Since 2005, when Sydney broke through for their maiden Premiership, three teams have dominated the competition like no others. In this time, they have combined for nine of the last 13 premierships, as well as at least one of these teams featuring in 11 grand finals over this time, and consistently defied expectations to stay at the pointy end of the ladder. These teams are Geelong, Hawthorn and Sydney, and all have been at the forefront of the competition in the last decade and a bit.

After Leo Barry’s match saving mark, the Swans celebrate the 2005 premiership.

However, with this year being the first since 2002 that at least one of these teams hasn’t featured in a Preliminary final, after early exits from this year’s finals series, it’s looking likely that their reins are all entering the beginning of the end. Who will leave the eight first? Today, we predict dynasty most likely to fall the earliest.

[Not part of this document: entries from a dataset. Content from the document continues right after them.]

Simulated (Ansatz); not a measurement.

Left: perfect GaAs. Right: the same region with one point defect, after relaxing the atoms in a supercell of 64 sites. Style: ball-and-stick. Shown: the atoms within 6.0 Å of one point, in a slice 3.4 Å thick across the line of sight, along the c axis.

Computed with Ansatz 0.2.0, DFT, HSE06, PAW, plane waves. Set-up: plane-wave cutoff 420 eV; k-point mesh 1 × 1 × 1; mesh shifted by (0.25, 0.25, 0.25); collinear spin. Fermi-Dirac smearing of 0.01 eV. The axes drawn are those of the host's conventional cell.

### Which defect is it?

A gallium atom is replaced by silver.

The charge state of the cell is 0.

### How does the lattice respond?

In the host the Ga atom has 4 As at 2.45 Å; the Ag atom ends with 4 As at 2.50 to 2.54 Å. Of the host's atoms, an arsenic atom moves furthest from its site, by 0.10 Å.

Most Likely to fall out of the eight this year (in order of most to least):

Sydney:

We have Sydney at the top of this list, and the most likely to crumble next year for a few reasons. From the rumblings of many Sydney supporters, they are fed up with the ‘one paced’ game style of John Longmire, who seems to have no tricks up his sleeve and no more cards left to play. They are fed up with consistent lack of flair and pace from players on their list, and they are fed up with the large number of former Swans who seem to be out of form or out of luck. Combine this with a team that look very tired, and one where a number of stars of former guns are set to depart this year, and you have a team that is seriously set to slide.

The bang on Longmire might be a bit harsh, considering he has the second best winning percentage of any coach in the game at the moment, however his, and all other points still stand. Unless major beneficial changes are made in the harbor city this offseason, expect the Swans to be overtaken by a wave of younger teams looking for their time in the sunshine.

Unfortunately for Horse, the Swans are set to slide in 2019.

Geelong:
While Geelong has been there or there about for as long as many fans care to remember, is their premiership window about to come crashing down on Gary Ablett’s incredible, yet ageing career. While time and time again, Chris Scott has done his best to hold it wide open, to allow mastermind recruiter Stephen Wells to temporarily prop it up with the best recruit’s free agency has to offer and some outstanding draft picks, its seeming likely, especially given this year’s exit from their finals campaign, that this temporary fix was indeed temporary, and can’t be sustained forever.

While they still certainly have one of the top eight lists in the competition, their spine of senior players isn’t getting any younger, and the under 25’s don’t appear to have the quality of their older counterparts. Pair this with an extremely poor finals record, and a coach under a lot of pressure to finally deliver a consistent season where the cats push deep in September, and it looks like the footy community has a recipe to soon watch the cats fall out of the eight.

The Cats will want to deliver a premiership for Gaz before his impending retirement.

Hawthorn:
We’ve put Hawthorn as the most unlikely team to fall out of the eight next year for one simple reason: Alistair Clarkson. The man is a genius, and after years of underestimating him, the footy community still doubted him in getting his Hawks to play finals, let alone have them making the top four. The Hawks have two stars in Mitchell and Breust, who are well supported by other above average players such as O’Meara, Smith, Stratton, Gunston, Sicily and Shiel, but after that the quality of player starts to seriously drop away. However, the good thing for the Hawks is that none of these players look to be going anywhere in the next 4-5 years, and youngsters that had promising seasons in Worpel, Morrison, Howe, Nash and Burton, among others, all look likely to become big contributors for the Hawks in the next 2-3 years.

Except for the Retirements of Roughead, Burgoyne, and possibly Frawley at the end of next year, there seems to be no reason why they would take a backward step next year. While when their spine of above average players lose a bit of touch in the next three years or so they may spend a couple of years out of the eight recuperating and waiting for youth to catch up, it still seems as if Hawthorn will be in the eight more time than not in the coming decade, as long as they stick with Clarkson.

The Worpedo is going to be a big part of Hawthorn’s next decade of footy.